I have data on the sequence of courses taken by students and I would like to represent the flows between classes using a Sankey diagram. My data is in a Pandas dataframe in a long format, where each step that someone took has a row and the order of those steps is specified by a column order
:
student | course | order |
---|---|---|
Jerry | A | 1 |
Jerry | B | 2 |
Jerry | C | NaN |
Jessy | C | 1 |
Jessy | A | 2 |
Jessy | B | 3 |
Raphael | A | 1 |
Raphael | C | 2 |
Raphael | C | 3 |
Raphael | B | 4 |
Sally | A | 1 |
Sally | B | 2 |
Sally | C | NaN |
I pivoted this table to aggregate it into sequences with the count of each sequence:
course1 | course2 | course3 | course4 | count |
---|---|---|---|---|
A | B | End | End | 2 |
A | C | C | B | 1 |
C | A | B | End | 1 |
Note that I want to retain the End
value, but if this causes problems, I am happy to abandon this and just have people stop at a step.
Building a Sankey in Plotly requires a data format with the source and target. Here is the example on the Plotly docs.
source = [0, 1, 0, 2, 3, 3],
target = [2, 3, 3, 4, 4, 5],
value = [8, 4, 2, 8, 4, 2]
I need to get my data into the format above, but for my entire dataframe.
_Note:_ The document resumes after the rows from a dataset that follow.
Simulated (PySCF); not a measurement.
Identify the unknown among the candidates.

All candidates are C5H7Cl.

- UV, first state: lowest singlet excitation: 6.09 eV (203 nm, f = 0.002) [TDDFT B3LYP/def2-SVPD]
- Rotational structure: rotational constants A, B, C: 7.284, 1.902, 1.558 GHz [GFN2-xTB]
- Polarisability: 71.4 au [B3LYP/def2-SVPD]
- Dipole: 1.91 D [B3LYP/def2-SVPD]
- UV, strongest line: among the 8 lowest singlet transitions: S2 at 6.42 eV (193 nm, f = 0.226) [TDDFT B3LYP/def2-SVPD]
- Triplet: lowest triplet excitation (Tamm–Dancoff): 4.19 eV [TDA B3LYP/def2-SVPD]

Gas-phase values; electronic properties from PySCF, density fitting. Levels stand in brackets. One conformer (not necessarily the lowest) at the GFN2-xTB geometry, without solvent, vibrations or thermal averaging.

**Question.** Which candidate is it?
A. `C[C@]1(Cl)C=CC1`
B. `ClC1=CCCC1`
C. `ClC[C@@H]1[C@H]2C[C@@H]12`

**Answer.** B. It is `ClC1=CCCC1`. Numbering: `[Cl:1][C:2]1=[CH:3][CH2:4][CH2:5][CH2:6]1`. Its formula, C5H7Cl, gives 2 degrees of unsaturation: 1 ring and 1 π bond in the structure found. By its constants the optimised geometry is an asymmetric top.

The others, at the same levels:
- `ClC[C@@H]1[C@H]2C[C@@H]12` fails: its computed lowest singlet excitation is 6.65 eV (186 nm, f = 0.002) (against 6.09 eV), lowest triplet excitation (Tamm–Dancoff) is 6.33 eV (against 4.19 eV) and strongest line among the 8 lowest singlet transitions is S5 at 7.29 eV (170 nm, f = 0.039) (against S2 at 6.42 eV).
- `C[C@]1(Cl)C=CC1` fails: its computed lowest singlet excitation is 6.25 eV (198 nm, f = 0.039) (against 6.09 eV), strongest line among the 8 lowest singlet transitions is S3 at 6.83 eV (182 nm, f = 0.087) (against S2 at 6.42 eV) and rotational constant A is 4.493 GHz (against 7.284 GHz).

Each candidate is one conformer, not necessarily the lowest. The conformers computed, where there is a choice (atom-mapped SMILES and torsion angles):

If I was dealing with a small dataset, like the toy one above, I could manually create this. However, I have a dataframe with thousands of rows and I have no idea how to do this in Pandas. It looks like some sort of window calculation, but I have no idea how to do it.
I am also kinda confused about how to create the coding scheme because my failed attempts create a viz that doesn't have a sequence of four courses.
Any help is much appreciated.
Toy data:
student = ['Jerry','Jerry','Jerry','Jessy','Jessy','Jessy','Raphael','Raphael','Raphael','Raphael','Sally','Sally','Sally']
course = ['A','B','C','C','A','B','A','C','C','B','A','B','C']
order = [1,2,np.NaN,1,2,3,1,2,3,4,1,2,np.NaN]
df = pd.DataFrame({'student':student, 'course':course,'order':order})